Ghalib Anez, a legal consultant and member of the Damascus Provincial Council, said “there are hidden hands at play,” without accusing any specific party. Speaking to Syria Direct, he called for all people from al-Hajar al-Aswad to be allowed to “return and restore their homes following a technical inspection, as happened in the city of Darayya.”
Trading in rubble
Al-Shami once dreamed that the war would end so he could return home. Now, he finds himself wishing “it hadn’t ended.” His home withstood the fighting in al-Hajar al-Aswad. It was only after that “demolition operations targeting undamaged homes began, without any accountability.”
Al-Jazira neighborhood is where the most extensive demolition operations are currently taking place, al-Shami said. “If demolition continues at this pace for another month, the entire neighborhood will be reduced to rubble,” he added. Al-Shami estimated that “10 cars loaded with iron and recyclable materials leave the neighborhood every day, heading to the Hamsho iron factory in the industrial city of Adra.”

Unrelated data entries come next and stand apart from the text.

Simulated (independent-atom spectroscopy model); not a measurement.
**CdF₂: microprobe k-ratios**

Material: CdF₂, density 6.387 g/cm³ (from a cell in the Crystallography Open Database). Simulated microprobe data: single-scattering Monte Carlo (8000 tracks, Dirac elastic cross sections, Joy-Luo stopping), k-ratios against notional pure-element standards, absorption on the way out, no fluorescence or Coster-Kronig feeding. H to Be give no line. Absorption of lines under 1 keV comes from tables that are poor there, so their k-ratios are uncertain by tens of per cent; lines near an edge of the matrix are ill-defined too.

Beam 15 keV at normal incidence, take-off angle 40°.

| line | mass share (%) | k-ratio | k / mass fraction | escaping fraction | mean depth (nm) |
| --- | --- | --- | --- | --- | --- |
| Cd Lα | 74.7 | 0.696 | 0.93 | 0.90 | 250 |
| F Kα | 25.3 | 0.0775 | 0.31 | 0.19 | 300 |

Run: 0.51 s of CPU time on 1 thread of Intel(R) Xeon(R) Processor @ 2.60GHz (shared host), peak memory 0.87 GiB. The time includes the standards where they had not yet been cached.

Muhammad Saber Hamsho, the plant’s owner, is accused of being “the top scrap dealer” working with the Syrian army’s 4th Division which is involved in looting rubble from destroyed buildings.
Two additional sources from al-Hajar al-Aswad—who requested anonymity for security reasons—also told Syria Direct that rubble removal contractors work with the 4th Division to strip iron from buildings to sell to Hamsho for recycling.
In a July report, the Syrian Observatory for Human Rights (SOHR) also accused members of the pro-Damascus National Defense Forces (NDF) militia of “demolishing damaged buildings and houses, including some intact buildings” in al-Hajar al-Aswad.
Satellite images show ongoing demolitions in the north of al-Hajar al-Aswad. A picture taken on 29/9/2023 image shows an increase in the number of demolished buildings compared to 7/9/2022 (Google Earth/SkyFi/Syria Direct)
The demolition and looting of homes in areas retaken by Damascus has become a systematic practice. Regime security and military services in several parts of the country—such as the southern and eastern Idlib countryside—advertise “affiliation contracts” with extra pay for work in demolition operations.
Redevelopment
Said Muhammad (a pseudonym), 55, believes “the government does not want residents to return to their homes. By giving rubble removal contractors free rein, and not restoring services in al-Hajar al-Aswad, it achieves its objective.”
In 2021, Muhammad’s request to restore his apartment in al-Hajar al-Aswad’s Tishreen neighborhood was approved, but “a month later, I found the building’s staircase leading to my third-floor apartment demolished,” he told Syria Direct. “It felt like they were telling me I couldn’t return.”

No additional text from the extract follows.